3 Risks of Trading Bankruptcy Claims You Should Know

3 Risks of Trading Bankruptcy Claims You Should Know

Bankruptcy claims trading refers to the buying and selling of claims against a bankrupt company by creditors seeking to recover a portion of their investment. This activity occurs during bankruptcy protection when the debtor's assets are being liquidated to repay the creditors.

Modern debt markets allow for extensive trading in the claims of distressed firms, including not only bonds and bank debt, but also trade credit and lease, tax, insurance, and derivative claims.1

Trading of bankruptcy claims in particular is a complex, multi-dimensional, and dynamic market that varies depending on timing, asset class, and trading motivation, and may impact the bankruptcy reorganization process differently.2  It is important to note that the bankruptcy market is a valuable tool for resolving complex financial disputes and ensuring efficient allocation of resources.

Claims trading is an integral part of the bankruptcy process and extensive due diligence is required by sellers and buyers to understand how to navigate the market. Below, we’ve identified some key risks that investors should be aware of. 

Risk 1:  Lack of transparency and information asymmetry in the trading of bankruptcy claims

One of the most significant risks associated with bankruptcy claims trading is the lack of transparency and information asymmetry. Buyers may not have access to all relevant information about the underlying assets or debts, making it difficult to accurately value claims.

To mitigate this risk, investors should conduct thorough due diligence on the bankrupt company and its assets. This includes reviewing court filings, financial statements, and other relevant documents. Investors should also consider engaging the services of a bankruptcy attorney or financial advisor with expertise in bankruptcy claims trading to help them assess the risks and opportunities associated with investing in distressed assets. We understand, however, that this may not be a feasible option for all investors. 

The general lack of transparency and information asymmetry in claims trading can have a negative impact on the pricing and trading of claims. Through tokenizing claims, OPNX aims to provide price transparency to aid in the fair valuation of claims

Risk 2: Unforeseen delays to bankruptcy proceedings

A bankruptcy petition, typically filed in a federal bankruptcy court, starts the bankruptcy process. Once the petition is filed, an automatic stay goes into effect, halting most collection activities by creditors and giving the debtor some breathing room to restructure their debt or liquidate their assets.

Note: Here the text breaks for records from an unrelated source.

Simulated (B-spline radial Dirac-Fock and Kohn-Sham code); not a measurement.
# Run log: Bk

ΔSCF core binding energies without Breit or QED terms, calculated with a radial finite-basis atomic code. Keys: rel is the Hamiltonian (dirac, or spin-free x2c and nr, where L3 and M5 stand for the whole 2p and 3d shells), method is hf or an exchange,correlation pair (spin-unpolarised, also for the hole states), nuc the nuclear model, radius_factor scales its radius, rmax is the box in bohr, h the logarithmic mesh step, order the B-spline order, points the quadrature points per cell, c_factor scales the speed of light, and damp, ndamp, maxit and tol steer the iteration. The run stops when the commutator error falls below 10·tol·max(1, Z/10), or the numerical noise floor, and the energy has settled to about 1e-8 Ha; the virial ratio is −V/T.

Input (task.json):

There are several factors that may cause unforeseen delays during the bankruptcy process, including complex financial issues, disputes among stakeholders, legal challenges, and administrative hurdles. For example, the Celsius bankruptcy proceeding has been notably delayed due to changes in the bidding process for Celsius assets.

Example: Celsius Disclosure Statement Filing Extension


Risk 3: Unpredictability of Chapter 11 bankruptcy processes

When it comes to trading claims for a company undergoing Chapter 11 Chapter 11 of the U.S. Bankruptcy Code, one risk that cannot be overlooked is the uncertainty around the bankruptcy process. That is, the possibility that the company may not be able to successfully restructure and emerge from bankruptcy, resulting in a total loss for claim holders. While Chapter 11 of the U.S. Bankruptcy Code allows a company to restructure its debts and operations, and continue operating its business, the value of the company's assets may be less than the total amount of its debts, leading to lower payouts for claim holders than expected. 

Furthermore, note that in a Chapter 11 bankruptcy, unsecured claims (those who do not have a specific claim to the debtor’s assets) are not given priority and must share any distribution of the debtor's assets with other unsecured claims. The bankruptcy court will typically outline a priority scheme designed to ensure that claims are paid in a fair and orderly manner. 

Taking the Celsius bankruptcy as an example, Celsius Earn customers will be treated as unsecured claims in Celsius' bankruptcy and according to the priority scheme, will be last in line for repayment after Celsius repays higher-priority debts.3


Bankruptcy petition:
A legal document filed by an individual or business that seeks relief from its debts through bankruptcy and includes details such as the debtor's assets, liabilities, income, expenses, and other financial information.

Bankruptcy protection:
A legal status granted to individuals, businesses, and other entities that are unable to pay their debts. It provides temporary relief from debt collection activities.

Disclosure Statements:
A document required by the bankruptcy court that provides detailed financial information about the debtor, including assets, liabilities, income, and expenses. It is typically filed in conjunction with a plan of reorganization and must be approved by the court before the plan can be implemented.

Secured creditors:
Creditors who have a security interest in the debtor's property. In the event of default or bankruptcy, secured creditors have the right to seize and sell the property to satisfy the debt.

Plan of reorganization:
A detailed proposal submitted by the debtor for restructuring its debt and operations in bankruptcy. The plan must be approved by the creditors and the court, and it typically involves the repayment of some or all of the debt over time. The plan may also include provisions for the sale of assets, the renegotiation of contracts, and the reorganization of the business.